Originally posted by Peter Campbell
If this is still about HP #- Use the "seat of the pants dyno" With real #s- a 1/4 mile track. Start stock. Do 1/2 hour of off roading- Immediately line up and do three runs. Put on one or the other systems, do another 1/2 hour of off roading, put weight in for the fuel burned/spilled (7 lbs per gallon ) and line up three more times, same driver same truck same day- do not tell the driver what his configuration is. Then the other system. same deal. If you want to get fancy do it again with a pusher pump system no air separation. If the truck started out bone stock with a failing lift pump, the numbers would be good- until you compared with the stock plus pusher. There would be some improvement even with the lift pump working right. The improvement may be very small with a pusher pump ( no air separation ). If the pressure is maintained high enough the air pockets and cavitation should be significantly decreased- not eliminated.
I for one think of the dyno as a measuring device- not the end all. Performance at its job is the real test of machinery. You do not drive dynos you drive vehicles. This was even mentioned in an old DC publication ( that is dodges Direct Connection , not Daimler Chrysler ) About people testing sprint engines with a 440 and quadra bog ( AKA quadrajet), the 440 on dyno did a good 150 HP more than the 383 with a small holly. The 383 with the small holly was faster-on the track- where they raced than on the dyno where the 440 did better. The 3/4 second of bog time and the extra tire spin and loss of traction slowed down the 440 car. How could I loose- my dyno sheet is better.
So shake the fuel ( off road ) and then test on a roadbed ( 1/4 mile). This would test the advetised characteristics of the system.
At work they handle the air entrainment concern with a " head tank " 10 feet above the engine. After the fuel forwarding pumps fill the 150 gallon head tank it can sit quietly and settle. Good for about 1/2 hour of run time. If you have a stationary power plant this works very well. Air pockets do not delay the injection event very much in a 900 RPM machine with a 1050 RPM redline. If you test the vehicle stationary ( not doing its designed job ) then the test does not factor in all the things that need to be tested. For an air filter comparison it is not loosing much accuracy, for a product designed to deal with fuel sloshing it is not testing much at all. Put the entire dyno jet on a shake table, that will properly simulate more of the conditions.
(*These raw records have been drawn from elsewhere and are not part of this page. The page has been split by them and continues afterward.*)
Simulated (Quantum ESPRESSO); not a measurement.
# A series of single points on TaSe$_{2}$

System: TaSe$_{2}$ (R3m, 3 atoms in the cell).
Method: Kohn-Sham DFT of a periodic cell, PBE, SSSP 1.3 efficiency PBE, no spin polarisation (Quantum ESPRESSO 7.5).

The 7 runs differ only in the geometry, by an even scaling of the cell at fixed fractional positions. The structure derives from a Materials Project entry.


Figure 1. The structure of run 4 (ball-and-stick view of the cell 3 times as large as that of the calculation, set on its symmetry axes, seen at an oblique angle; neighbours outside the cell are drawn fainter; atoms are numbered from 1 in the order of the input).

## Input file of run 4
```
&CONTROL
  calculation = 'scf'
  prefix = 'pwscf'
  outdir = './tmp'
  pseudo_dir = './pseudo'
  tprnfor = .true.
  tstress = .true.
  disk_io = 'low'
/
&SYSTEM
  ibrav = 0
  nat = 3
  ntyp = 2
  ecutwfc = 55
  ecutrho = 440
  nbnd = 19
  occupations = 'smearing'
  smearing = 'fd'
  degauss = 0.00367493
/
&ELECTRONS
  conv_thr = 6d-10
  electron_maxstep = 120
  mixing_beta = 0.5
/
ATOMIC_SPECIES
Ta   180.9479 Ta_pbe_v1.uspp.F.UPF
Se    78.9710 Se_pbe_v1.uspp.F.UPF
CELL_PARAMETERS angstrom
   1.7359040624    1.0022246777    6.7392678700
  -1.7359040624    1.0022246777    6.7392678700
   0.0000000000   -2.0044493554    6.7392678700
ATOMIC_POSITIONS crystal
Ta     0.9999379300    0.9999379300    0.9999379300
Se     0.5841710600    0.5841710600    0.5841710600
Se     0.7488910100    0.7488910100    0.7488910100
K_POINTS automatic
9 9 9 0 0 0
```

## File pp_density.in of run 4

This seems to be common sense- at least to me. But one of the venders got severly flamed for suggesting that maintainig a vehicle stationary by strapping it to a dyno will negate most possible gains froma system designed for fuel slosh concerns, Then got flamed again because the G-tech is a accelerometer derived computer box, and not a real big impressive and expensive skid- when he wanted to test a VEHICLE IN MOTION.
Sorry to those that race thier dyno charts- it is only a measuring tool- with limitations.